Yeah I'll trust the gauge anyday

I paid 6k for this car, guy had about 14 in motor, trans and rear end work done.

Thing I noticed in all the paperwork was the builder only put 30#injectors in and non adjust fuel reg which pretty much told me that he didnt want the customer to blow up the

Motor has about 2000 miles on it, lots of goodies, IM learning quick since I am a chevy guy.
Actually, I would not recommend plumbing your boost gauge source into the wastegate/solenoid lines as it's not a very true reading as to what is actually going into the motor. The best place to tap into for an aftermarket boost gauge is the line that runs over to the MAP sensor located on the passengers side inner fender. If your car has an analog "needle" style dash, you will have a MAP sensor. Tee into this line and run your new vacuum/plastic nylon line into the car. If your car has a digital dash, you won't have a MAP sensor, but you will have a Hobbs switch. This vacuum line comes off the top of the throttle bodys' vacuum distribution block and is a more accurate reference point to tee into. This reading is the true reading of boost that the motor is actually taking in. You also do not want to tee into the vacuum line that feeds the fuel pressure regulator either. You do not want to create the opportunity for a vacuum leak to occur at the regulator, that is a recipe for disaster.

I agree with RUQWKNF...if you tee off before the solenoid you wont have an accurate reading because the purpose of the solenoid is to bleed off boost... MAP sensor line is where I run mine from as well.
Thing I noticed in all the paperwork was the builder only put 30#injectors in and non adjust fuel reg which pretty much told me that he didnt want the customer to blow up the

Actually that was pretty short-sighted of the engine builder. Big injectors and an adjustable regulator would help guarantee he had enough fuel to support more boost.

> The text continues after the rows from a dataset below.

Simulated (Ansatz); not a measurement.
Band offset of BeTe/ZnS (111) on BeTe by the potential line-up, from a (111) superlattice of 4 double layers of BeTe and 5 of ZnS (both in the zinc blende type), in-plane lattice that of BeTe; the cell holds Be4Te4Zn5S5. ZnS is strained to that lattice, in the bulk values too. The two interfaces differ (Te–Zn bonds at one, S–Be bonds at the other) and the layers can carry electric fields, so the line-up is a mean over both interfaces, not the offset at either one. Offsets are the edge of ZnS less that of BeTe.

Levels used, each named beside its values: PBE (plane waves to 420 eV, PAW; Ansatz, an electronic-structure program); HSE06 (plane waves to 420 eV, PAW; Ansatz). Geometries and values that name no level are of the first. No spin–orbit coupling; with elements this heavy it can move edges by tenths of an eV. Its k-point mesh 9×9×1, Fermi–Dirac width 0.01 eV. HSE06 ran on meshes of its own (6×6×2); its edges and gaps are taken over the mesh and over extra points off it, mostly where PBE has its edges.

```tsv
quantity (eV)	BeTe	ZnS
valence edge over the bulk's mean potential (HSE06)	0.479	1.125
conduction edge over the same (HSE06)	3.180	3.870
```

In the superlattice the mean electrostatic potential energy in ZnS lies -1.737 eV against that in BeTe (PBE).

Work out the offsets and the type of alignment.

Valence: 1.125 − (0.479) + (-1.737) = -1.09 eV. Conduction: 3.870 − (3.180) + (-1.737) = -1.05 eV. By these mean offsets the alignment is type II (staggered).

But on the other hand the guy he built the car for whom I purchased it from had no clue..he took it at face value and assumed thats all she had, but he informed me that he was told to bring it back once broken in for upgrade which he never did.

I really need a scanmaster and fast though, it is idle'n high... no vacuum leaks and now Ive heard some dang powersteering switch could make it idle high as well as IAC etc so I really need to get it plugged in or else I might find myself trippin over dollars to pick up dimes.